Releasing the report this week would have been inopportune for the Bush administration, its critics said, because it would have come on the eve of a final vote in Congress on energy legislation six years in the making. The bill, as it stands, largely ignores auto mileage regulations.

The executive summary of the copy of the report obtained by The Times acknowledges that "fuel economy is directly related to energy security," because consumer cars and trucks account for about 40 percent of the nation's oil consumption. But trends highlighted in the report show that carmakers are not making progress in improving fuel economy, and environmentalists say the energy bill will do little to prod them...

Eryn Witcher, a spokeswoman for the E.P.A., said the timing of the release of the report had nothing to do with the energy bill deliberations...

While the proposed bill, as it stands, does offer limited tax credits for hybrid electric cars and advanced diesels, environmental groups object to extending mileage credits for vehicles that can be filled up with an ethanol blend instead of gasoline; many consumers who purchase such vehicles are not even aware of the feature.

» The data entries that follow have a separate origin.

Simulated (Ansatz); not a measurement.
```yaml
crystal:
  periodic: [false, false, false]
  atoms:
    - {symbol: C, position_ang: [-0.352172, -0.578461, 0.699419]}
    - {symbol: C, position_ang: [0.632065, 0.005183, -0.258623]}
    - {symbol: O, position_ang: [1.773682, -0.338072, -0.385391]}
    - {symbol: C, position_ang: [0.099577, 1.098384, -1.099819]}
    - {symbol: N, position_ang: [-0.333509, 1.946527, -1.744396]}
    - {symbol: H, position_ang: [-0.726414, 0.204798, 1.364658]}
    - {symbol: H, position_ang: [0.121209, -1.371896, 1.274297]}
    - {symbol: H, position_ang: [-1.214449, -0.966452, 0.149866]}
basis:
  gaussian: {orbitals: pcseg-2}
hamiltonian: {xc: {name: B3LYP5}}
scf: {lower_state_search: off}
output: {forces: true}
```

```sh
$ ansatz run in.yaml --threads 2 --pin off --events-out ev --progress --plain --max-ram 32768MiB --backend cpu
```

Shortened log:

The E.P.A. report illustrates what has happened as the industry has poured resources into S.U.V.'s, minivans and family-oriented pickup trucks, vehicle types with less stringent fuel economy requirements than cars. The average new vehicle weight has risen to about 4,000 pounds today, from about 3,200 in the early 1980's. At the same time, the horsepower of an average engine has roughly doubled over two decades, trimming four seconds from the time it takes for the average vehicle to accelerate from zero to 60.

The full article can be read here but it requires registration, which is free.

I have the sense that we're fiddling while oil burns. Our response to our oil dependence on many unsavoury parts of the globe has been to cut taxes, encourage people to shop more and do nothing, absolutely nothing, about encouraging conservation of energy. It was photos of President Bush holding hands with and kissing the Saudi Crown Prince this past spring that finally revolted me enough to get back into commuting by bicycle more and substituting the bike for the car when practical. I was ashamed to see our President sucking up to those who hate us. Which country provided 15 of the 19 9/11 hijackers? (hint: it wasn't Iraq) Who does he think funds the insurgents trying to kill our troops in Iraq? How does he think Al Qaeda gets its funding? Bake sales? And now, as this bloated, worthless piece of legislation is about to get voted on, the EPA stalls delivery of a report that might be mildly embarassing to the Administration and Congress. They should be embarassed.

5 comments:

Anonymous said...

Matt,

Bravo! Far too many U.S. citizens believe the adage of "sacrifice for thee, not me". But the Bush regime has raised the bar. While asking for the ultimate sacrifice from soldiers, who come from primarily disadvantaged circumstances, chickenhawk bastards like Cheney conveniently "had other interests" when they could have offered to be in harms way. I'm only surprised that the Bushies would even allow such a report to ever be published.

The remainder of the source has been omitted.